New roofing on meeting agenda 

  • The Shea Theater on Avenue A in Turners Falls. Staff Photo/Dan Little

  • The Montague Town Hall in Turners Falls. Staff Photo/Dan Little

Staff Writer
Published: 2/12/2019 10:33:20 PM

TURNERS FALLS – In six days, voters will decide whether to replace the Shea Theater upper roof and the Town Hall annex roof as well as adopt new zoning bylaws.

Those topics are coming up at the Special Town Meeting on Feb. 19.

The Shea request is for an additional $47,975 for the removal of all roofing ballast and existing roofing and insulation, to make way for installation of insulation on the upper roof deck as well as a new membrane and other repairs to get a 20-year warranty, according to Town Administrator Steve Ellis.

The total cost of the project is $96,975, including a 25 percent construction contingency, which the Capital Improvement Committee views as necessary because of the complexity of the project, according to Ellis.

“This is an old building. It’s kind of complicated. We don’t know everything that’s under it. It has roof drains that could have issues, that have had issues in the past,” Ellis said. “We don’t want to find ourselves in the position where we have to wait for additional funding when we are half way into the project.”

The project will also include an inspection of the lower roof and addressing any issues that may be identified there.

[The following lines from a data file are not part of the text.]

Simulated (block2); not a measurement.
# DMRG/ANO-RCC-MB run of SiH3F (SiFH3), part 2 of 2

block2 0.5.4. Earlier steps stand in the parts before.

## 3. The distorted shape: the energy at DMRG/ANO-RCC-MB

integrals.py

In a joint meeting of the Finance Committee and the Selectboard, Ellis told the board why the appropriation is coming before the town in a Special Town Meeting.

“This request reflects a shift from an understanding that we could simply reseal/repair the upper roof to a better grounded understanding, informed by professional assessment, that replacement is the most viable and efficient option,” Ellis said. “Through this project, we hope to settle the matter of the Shea’s roof for many years to come and to dramatically enhance the building’s energy efficiency through insulation that meets modern energy code.”

Because the Shea is town-owned building, it is the town’s responsibility to maintain its basic structure, including the roof. Over the course of about four years, the town has been working to repair both the upper and lower level of the Shea’s roof. 

In 2015, an initial appropriation of $20,000 was granted in Town Meeting for the lower roof of the Shea, a smaller section of the roof line. The project was to re-seal its rubber membrane. The project was completed at same times as installation of HVAC ducts in October of 2017. The HVAC work was supported through Green Communities funding, according to Ellis.

In the same year, as part of the estimates for the lower roof, the town also received a quote for re-sealing the upper roof. Ellis said at the time officials thought it would yield a 10-year solution for the larger roof. It was believed at the time that both roofs could be re-sealed at the same time for no more than $27,500.

When formal bidding was done in October of 2017, the quotes for the upper roof came back much higher than the original estimate of $43,800 to $52,900. 

In May 2018, after an appropriation of $49,000 was approved by the town to re-seal the roof, contractors expressed concerns about the project and the ability to warranty the work while making an on-site inspection. A month later, the manufacturer deemed the re-sealing un-warranteeable due to uncertainty about the membrane and its structure, according to Ellis. At that point, the Capital Improvements Committee requested a roof estimate for the upper roof to provide a better understanding of the potential repairs needed and its cost.

“The vendor, Northeast Roof Consultants, recommended against re-sealing and presented expected costs of partial or full replacement,” Ellis said. “Total replacement was described as the most cost-effective and beneficial option and this approach was affirmed by the Montague CIC.” 

Town Hall annex roof

Another appropriation is being requested for the replacement of the Town Hall annex roof where the DPW grounds crew and equipment is housed, along with several garage bays used for cold storage.

Town Hall and its annex have three areas of flat roofing, all of which are at the first floor level. 

The request is for an appropriation of $165,000, which includes a 15 percent contingency, for repairing or replacing the Town Hall and Town Hall annex roofs.

According to Ellis, the annex and equipment room roofs were noted to be “in generally poor condition and in need of short term removal and replacement.”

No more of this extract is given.